Automatic stream capture script not detecting live broadcasts

I’m working on a Python script in my IDE that should automatically capture streams when a specific broadcaster goes live. The script keeps showing that the stream is offline even when I can see the person is actually streaming.

Here’s my current approach:

import subprocess
import json
import time
import os

broadcaster = "example_user"
video_quality = "720p"
output_directory = "D:/recordings/streams"
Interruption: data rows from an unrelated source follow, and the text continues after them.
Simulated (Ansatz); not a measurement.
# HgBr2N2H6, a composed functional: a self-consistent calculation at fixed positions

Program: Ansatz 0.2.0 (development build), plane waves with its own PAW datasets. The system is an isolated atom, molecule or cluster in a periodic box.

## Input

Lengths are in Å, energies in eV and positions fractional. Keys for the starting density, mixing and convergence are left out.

if not os.path.exists(output_directory):
    os.makedirs(output_directory)

while True:
    try:
        result = subprocess.check_output(["streamlink", "--json", f"https://www.twitch.tv/{broadcaster}", video_quality])
        data = json.loads(result.decode("utf-8"))
        stream_link = data["streams"][video_quality]["url"]
        timestamp = time.strftime('%Y%m%d_%H%M%S')
        filename = f"{broadcaster}_{timestamp}.mp4"
        full_path = os.path.join(output_directory, filename)
        print("Found active stream, beginning capture...")
        subprocess.call(["streamlink", stream_link, video_quality, "-o", full_path])
    except:
        print("No active stream found, waiting 60 seconds...")
        time.sleep(60)

The output constantly shows “No active stream found” even during confirmed live broadcasts. I’ve tried reinstalling Python and all dependencies but the issue persists. Any ideas what might be causing this detection problem?

you’re mixing up the streamlink syntax. don’t extract the json stream url - just pass the twitch url directly. that bare except is hiding the real error messages too. add print(e) in your except block to see what’s actually failing first.

This is probably an authentication issue, not your code. Twitch has been cracking down on API access lately - lots of streams need proper auth tokens now to check if they’re live. I ran into the same thing with my monitoring script until I figured out streamlink wasn’t getting channel access. First, update streamlink to the latest version. Then set up auth by running streamlink --twitch-oauth-authenticate to grab a token. Also, ditch that bare except clause and catch the specific exception instead - print the actual error so you can see what streamlink’s complaining about. In my experience, about 70% of these detection problems are auth-related, not coding issues.

hey, it sounds like ur having a tough time! try running streamlink --json https://www.twitch.tv/example_user first to see if it detects the channel at all. if that works, then use streamlink https://www.twitch.tv/example_user 720p -o filename.mp4 to get the stream.

Your streamlink command structure is the problem. You’re passing the extracted stream URL directly to streamlink in the second call, but streamlink needs the original Twitch URL format. When you grab the stream link from the JSON output, you get a raw video URL that streamlink can’t handle. I ran into this exact issue building my own capture system. Don’t extract the stream URL and pass it back - just use the original Twitch URL throughout. Replace your subprocess.call line with:

subprocess.call(["streamlink", f"https://www.twitch.tv/{broadcaster}", video_quality, "-o", full_path])

Throw in --retry-streams and --retry-max parameters too - they’ll handle connection hiccups during long streams. This approach has worked solid for my automated recording setup.

Had this exact problem six months ago - drove me crazy for days. You’re probably hitting Twitch’s rate limits with how you’ve set up the detection loop. Running streamlink every 60 seconds triggers their anti-bot stuff, especially without proper delays. Bump your sleep interval to at least 300 seconds and add random delay variation so requests aren’t perfectly timed. Also try the --twitch-disable-ads flag - sometimes helps with detection. What really fixed it for me: check the Twitch API directly for stream status first, then only call streamlink when the API confirms it’s live. Way less load on streamlink and much more reliable detection. Also make sure your streamlink version supports the newer OAuth flow - older versions are garbage with recent Twitch changes.